This sector contains all our credit jobs. Credit professionals are often referred to as ‘credit risk managers’ ‘credit analysts’ or ‘credit officers’, while some banks simply use a seniority level followed by the key word – e.g ‘vice president, credit’. Whatever the title, over the course of their credit careers they are essentially tasked with reviewing credit applications from the bank’s clients (e.g. corporations wanting to borrow money) or from financial institutions who are the firm’s counterparties.

Credit risk is the risk of loss of principle if a borrower defaults on a loan repayment obligation. It arises whenever an individual or company expects to use future income to pay a current debt. Credit risk analysts and professionals help to mitigate this risk by preparing credit proposals and credit reviews, which provide the business with independent assessments about the financial standing of prospective and existing borrowers.

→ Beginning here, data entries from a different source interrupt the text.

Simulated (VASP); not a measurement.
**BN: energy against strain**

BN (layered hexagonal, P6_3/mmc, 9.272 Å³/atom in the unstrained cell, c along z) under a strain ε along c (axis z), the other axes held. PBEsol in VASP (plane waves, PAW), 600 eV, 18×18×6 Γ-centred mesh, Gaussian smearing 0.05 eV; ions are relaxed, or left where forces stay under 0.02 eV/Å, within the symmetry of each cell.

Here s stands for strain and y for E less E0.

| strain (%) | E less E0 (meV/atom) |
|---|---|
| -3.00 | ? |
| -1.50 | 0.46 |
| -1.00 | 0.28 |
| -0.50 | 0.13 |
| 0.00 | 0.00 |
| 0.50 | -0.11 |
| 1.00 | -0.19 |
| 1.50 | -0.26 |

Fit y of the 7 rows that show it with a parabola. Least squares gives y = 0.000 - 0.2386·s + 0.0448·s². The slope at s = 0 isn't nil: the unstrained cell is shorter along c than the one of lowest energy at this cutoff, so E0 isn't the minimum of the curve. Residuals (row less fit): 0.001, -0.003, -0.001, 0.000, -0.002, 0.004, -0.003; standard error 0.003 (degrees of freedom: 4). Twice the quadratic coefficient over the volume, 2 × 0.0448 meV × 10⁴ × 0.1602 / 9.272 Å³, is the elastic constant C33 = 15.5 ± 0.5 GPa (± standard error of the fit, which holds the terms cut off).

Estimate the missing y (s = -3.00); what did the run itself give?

Credit analysts collaborate with the lending team to ensure that credit proposals or extensions are approved or declined in accordance with both the firm’s internal credit policies and local regulations. Most lenders use their own models (credit scorecards) to rank potential and existing customers according to risk. Factors such as operating experience, management expertise, asset quality, and leverage and liquidity ratios are taken into account.

The aim is to ensure high credit quality through the structuring, sanctioning, monitoring and control of credit applications, as well as ongoing maintenance of credit standards. It is also the job of credit analysts to perform regular reviews of clients whose credit portfolios require close monitoring. This helps to ensure that any deterioration is quickly recognised and that credit risk is mitigated.

Credit professionals, especially senior ones, maintain close working relationships with the business and must understand their portfolio and risk capabilities. They must also stay up to date with financial analysis and the risk profiles of their assigned sectors, borrowers and counterparties throughout their credit careers. Ultimately, they must balance the desire of front-office sales staff to expand the business, with the need to lend prudently and make sound credit decisions.

There are credit risk issues within different types of transactions – including corporate banking, project finance, structured trade and syndications. And it’s not only banks that recruit credit professionals. Private equity firms, for example, use them to manage the credit risk of counterparties and investment-related service providers.

Credit jobs can also be quite specific, such as roles which focus only on counterparty risk and involve due diligence visits to financial institutions to collect credit information. Financial records are analysed on excel spreadsheets so that the bank has a realistic assumption of future operating performance.